Letters to the Editor

Readers condemn State Parks’ plan to develop Oso Flaco for OHV use

File photo of Oso Flaco Lake boardwalk in southernmost San Luis Obispo County.
File photo of Oso Flaco Lake boardwalk in southernmost San Luis Obispo County. jjohnston@thetribunenews.com

‘Disastrous idea’

California State Parks has proposed a new, southern dune buggy entrance to the Off-Highway Recreational Vehicle Area at Oso Flaco Lake.

This is a disastrous idea. It undermines the multi-decade efforts of The Nature Conservancy, the SLO Land Conservancy, the U.S. Fish and Wildlife Service and others in creating the Guadalupe-Nipomo Dunes Preserve, which protects thousands of acres of rare and pristine dunes hosting a multitude of flora and fauna, including the rare snowy plover, least tern and western pond turtle. Oso Flaco Lake is an integral part of the preserve, and State Park’s proposal would not only impair the region’s ecosystem, it also would seriously detract from the fishing and hiking experience there, convert 120 acres of agricultural land and add an off-highway vehicle staging area for increased motorized access to the OHV park.

Visit Oso Flaco Lake and see for yourself why this beautiful area is worth preserving. For more information, see www.oceanodunespwp.com and get your name on the mailing list — please get involved and help prevent this ecological calamity.

Kara A. Woodruff, San Luis Obispo

Bad plan is recycled

Forty years ago I worked with the Dunes Task Force of the local Sierra Club seeking to limit the expansion of the Pismo Beach SVRA into the sensitive habitats surrounding Oso Flaco Lake. We cited the Local Coastal Plan and studies by the California Department of Fish and Game that recognized the Oso Flaco Lake region as the most sensitive and valuable ecological region in California.

We took the director of State Parks on a tour through the area and presented The First Annual Day of the Dunes program, which extolled the virtues of saving the natural resources of the area from further off-road vehicle (ORV) destruction. By 1980, the SVRA shelved its plans.

Fast forward to 2019. Pismo SVRA has proposed similar plans to those we stalled almost 40 years ago. Nothing has changed. Oso Flaco Lake is still the most sensitive and valuable natural habitat in California. ORVs are still as destructive as previously noted.

I oppose the planned destruction involved in both of the “concepts” for ORV expansion, access, and camping at Oso Flaco Lake. Please join me in opposing their efforts by accessing the Pismo SVRA survey at www.oceanodunespwp.com/en/about by March 5.

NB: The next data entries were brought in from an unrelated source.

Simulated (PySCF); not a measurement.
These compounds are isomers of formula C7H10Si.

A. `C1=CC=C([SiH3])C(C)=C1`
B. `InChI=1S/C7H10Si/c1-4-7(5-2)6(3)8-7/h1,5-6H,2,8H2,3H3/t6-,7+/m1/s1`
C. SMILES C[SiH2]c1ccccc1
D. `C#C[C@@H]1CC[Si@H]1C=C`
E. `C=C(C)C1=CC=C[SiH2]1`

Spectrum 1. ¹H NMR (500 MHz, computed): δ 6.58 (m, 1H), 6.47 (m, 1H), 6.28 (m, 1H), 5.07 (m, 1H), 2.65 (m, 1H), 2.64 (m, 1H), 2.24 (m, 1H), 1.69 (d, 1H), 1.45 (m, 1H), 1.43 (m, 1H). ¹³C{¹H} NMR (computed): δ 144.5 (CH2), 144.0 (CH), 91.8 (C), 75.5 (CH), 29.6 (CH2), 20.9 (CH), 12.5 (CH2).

Michael C. Bondello, Arroyo Grande

Let us enjoy Oso Flaco

My family has been enjoying the pristine quiet of Oso Flaco for decades. I hope we will be able to continue to do so.

Allene Villa (Letters, Sunday, March 3) references the Pismo State Beach and Oceano SVRA Public Works Plan and she hopes development at Oso Flaco will improve and potentially close the Pier Avenue access to the beach vehicle area.

Among the many changes proposed for the pedestrian-friendly entrance to Oso Flaco are a 225- space campground, a “kids’ practice track” and a staging area for up to 250 off-highway vehicles. To accomplish this, the Plan intends to “widen and Improve Oso Flaco Road to allow for large RV access and increased traffic.”

It is not reasonable to think that “improvements” at Oso Flaco will lessen impacts on Pier Avenue; the pie will not be divided into smaller, distributed pieces, but will simply be made larger.

Should Pier Avenue access close, that traffic will presumably distribute between Grand Avenue and Oso Flaco; this will vastly increase the disturbance to this gorgeous, peaceful area.

We should all be able to enjoy the beauty that is Oso Flaco without the impacts that this development would bring.

Steve McGrath, Cambria

Preserve Oso Flaco

Oso Flaco should remain as it is. The willow-lined entrance road should be preserved for future generations because more and more parks will continue to be more manicured, and we humans need more natural environments to experience.

This space is aesthetically pleasing to us and it provides a good birding experience for both the fall and spring migrations as well as for permanent bird species. The proposed concepts are abhorrent to the birding community, as well they should be.

Of course, the boardwalk across the lake provides a spectacular birding and wildlife experience and it deserves to be preserved at all costs. Under no circumstance should you allow any OHV activity anywhere near there. If you must develop some of that space in the distant future, I believe it should be limited to tent camping.